A leading employment law specialist is warning that planned changes to the rules surrounding rights on dismissal could lead to a significant increase in other claims such as whistleblowing and discrimination.
John Buchanan, solicitor at Nottingham law firm Rothera Dowson, comments on the Government’s confirmation of plans to radically change core elements of employment legislation. Recently detailed by Business Secretary Vince Cable, the planned changes follow a consultation on resolving workplace disputes and include significant changes to the dismissal system. Under the plans, businesses with 10 employees or less would be able to use a ‘compensated no-fault’ dismissal system, meaning they could sack staff without the risk of a tribunal if they pay compensation.
From April this year, the qualification period for unfair dismissal will also be increased from one to two years; something John believes may not have the required impact of reducing the number of claims:
“This change basically means that staff will have to work for at least two years before they can claim unfair dismissal. However, I believe that those who feel that their dismissal hasn’t been handled correctly will simply look at other options that don’t require a two-year qualifying period. “I would expect to see more claims of discrimination and particularly more claims of whistleblowing, which could prove to be a real headache for employers, particularly as such claims tend to me more legally complex.”

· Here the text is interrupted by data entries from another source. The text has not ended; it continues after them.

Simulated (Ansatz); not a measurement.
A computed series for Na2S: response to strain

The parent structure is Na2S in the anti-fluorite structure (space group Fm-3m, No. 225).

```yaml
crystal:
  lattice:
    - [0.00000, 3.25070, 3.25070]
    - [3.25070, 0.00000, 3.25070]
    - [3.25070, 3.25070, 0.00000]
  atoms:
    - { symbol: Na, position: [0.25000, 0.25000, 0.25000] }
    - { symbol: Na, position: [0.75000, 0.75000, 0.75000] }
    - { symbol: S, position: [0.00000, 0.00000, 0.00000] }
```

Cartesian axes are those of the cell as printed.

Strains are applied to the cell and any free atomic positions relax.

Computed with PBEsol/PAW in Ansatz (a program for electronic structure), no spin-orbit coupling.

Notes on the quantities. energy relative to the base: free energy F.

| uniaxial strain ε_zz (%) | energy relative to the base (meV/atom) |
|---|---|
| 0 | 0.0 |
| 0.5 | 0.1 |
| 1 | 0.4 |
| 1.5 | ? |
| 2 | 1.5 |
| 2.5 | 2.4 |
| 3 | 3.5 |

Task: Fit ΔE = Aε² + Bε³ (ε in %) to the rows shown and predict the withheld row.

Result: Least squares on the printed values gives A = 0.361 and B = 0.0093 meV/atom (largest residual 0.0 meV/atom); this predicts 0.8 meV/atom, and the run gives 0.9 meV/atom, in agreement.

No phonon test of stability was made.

Mr Cable has also confirmed that consultation will be held on the proposed introduction of Employment Tribunal fees, designed to encourage Claimants to seriously consider the validity of their claims. The consultation will propose that employees should pay an initial fee to lodge a claim and then a second fee to progress the claim to a hearing. However, John does not believe that this proposal will go through in its entirety: “It would come as a huge surprise should any form of fee be introduced for issuing claims. If a fee is introduced, I believe that it will only be for issuing the case initially and I doubt any fee will exceed £100.”